What could have been done differently

Show me how you’d do anything different” says John Key about the Rena disaster. Let me count the ways.



Increase the liability limit as recommended in 2008.


In 2008, the select committee recommended that the maximum liability of a shipping company be doubled in line with international law. The briefing to the incoming minister that Steven Joyce got in the same year recommended updating hte Maritime Transport Act, including updating the maximum liabilities. Joyce did nothing.

Get specialist vessels as recommended in 2010.

After the Deepwater Horizon disaster, the Maritime Union recommended that New Zealand get one of more vessels with oil response capacity – the the Swedes and Norwegians, among others, have. Gerry Brownlee agreed with them but nothing was done. In February this year, Thompson Clarke presented a report to Maritime New Zealand recommending they reorganise the kit they did have and get more, saying:

“Time is the essence in spill response operations and it is essential that on site response agencies have access to equipment that is not only effective but of a size and weight that facilitates quick deployment if the potential effects of an oil spill are to be mitigated successfully at an early stage. The recommended changes are likely to incur capital expenditure of about NZ$2.4m on new equipment and a write off of about NZ$0.4m of obsolete equipment.”

Nothing was done. In fact, National cut Maritime New Zealand’s policy budget, depriving it of the capacity to reorganise itself in light of the recommendations and collect all the levies it was entitled to to fund new equipment (of course, those were just ‘back office’ jobs)

Get the Awanuia there quicker than 4 days.

The Awanuia is able to pump oil off the Rena. For the first 60 hours, she just sat in port at Auckland. Then, she had to go up to Mardsen Point to offload her oil before going to the Rena. Just stupid.

Get salvors there quicker than 4 days.

The Netherlands is just about as far away in the world as you can get from Tauranga. It took 4 days for the salvors to get here. In fact, when the Awanuia eventually showed up at the Rena, it couldn’t pump off oil because the salvors weren’t there yet.

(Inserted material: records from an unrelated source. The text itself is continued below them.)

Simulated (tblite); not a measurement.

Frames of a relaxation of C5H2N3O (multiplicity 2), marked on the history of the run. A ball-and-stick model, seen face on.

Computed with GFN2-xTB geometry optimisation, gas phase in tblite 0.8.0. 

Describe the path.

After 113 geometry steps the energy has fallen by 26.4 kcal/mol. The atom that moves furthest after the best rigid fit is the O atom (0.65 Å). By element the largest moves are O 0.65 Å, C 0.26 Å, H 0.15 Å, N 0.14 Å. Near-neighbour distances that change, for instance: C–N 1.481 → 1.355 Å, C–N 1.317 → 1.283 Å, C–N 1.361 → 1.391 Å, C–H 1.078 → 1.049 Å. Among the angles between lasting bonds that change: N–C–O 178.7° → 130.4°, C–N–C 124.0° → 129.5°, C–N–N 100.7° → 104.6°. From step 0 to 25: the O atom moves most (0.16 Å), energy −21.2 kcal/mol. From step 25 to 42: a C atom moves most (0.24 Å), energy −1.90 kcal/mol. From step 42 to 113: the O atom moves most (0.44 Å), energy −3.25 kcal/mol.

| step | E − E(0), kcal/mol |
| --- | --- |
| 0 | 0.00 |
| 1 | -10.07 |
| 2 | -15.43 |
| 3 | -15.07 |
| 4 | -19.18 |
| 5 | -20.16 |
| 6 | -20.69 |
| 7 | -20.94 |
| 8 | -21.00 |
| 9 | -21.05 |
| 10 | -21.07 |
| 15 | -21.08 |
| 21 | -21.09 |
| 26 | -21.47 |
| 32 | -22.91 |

It’s clear that the operation under the ship’s owners and loosely monitored by Maritime NZ was operating on far too leisurely a timeframe. From which we can draw a broader lesson, that the Nats will never accept: don’t leave the handling of nationally important events to private sector organisations. Their interests are always going to be different from the country’s – they’re not going to pay out to avoid costs that fall on broader society, not them.

Don’t turn down useful offers of assistance

The Lancer inflatable barges should have been out there mopping up oil as it was coming out. Maritime New Zealand ignored the offer due to what appears to be simple incompetence but the government knew the barges were on offer. If I was Key, I would have banged heads together and got them out there.

Organise the locals immediately.

It’s just unacceptable that locals were left to fend for themselves until training was offered on Day 8. Especially when as early as Day 2 Steven Joyce was saying that oil would be coming ashore

Put a moratorium on deepsea drilling.

It is simply indefensible to push ahead with deepsea drilling in these circumstances given the known risks and our manifest lack of capacity to manage a spill.

Replace Steven Joyce

Last week, I said that taking Joyce off the Rena would be seen as making the election campaign a higher priority but that, actually it would the management of Rena that he would be doing a favour. It’s palpably evident that Joyce is not the man for the job. He’s a small time former business owner who got hustled out of his own business and that mentality shows.

Rather than driving the operation and demanding better, he has made himself excuse-maker- and condescender-in-chief. He spends his time smirking and telling locals to “take deep breaths” and calling journalists “armchair critics

So, that’s what I would have done differently, Mr Key. But keep on saying nothing could have been improved upon if you like. No-one believes you and it’s costing you votes every day.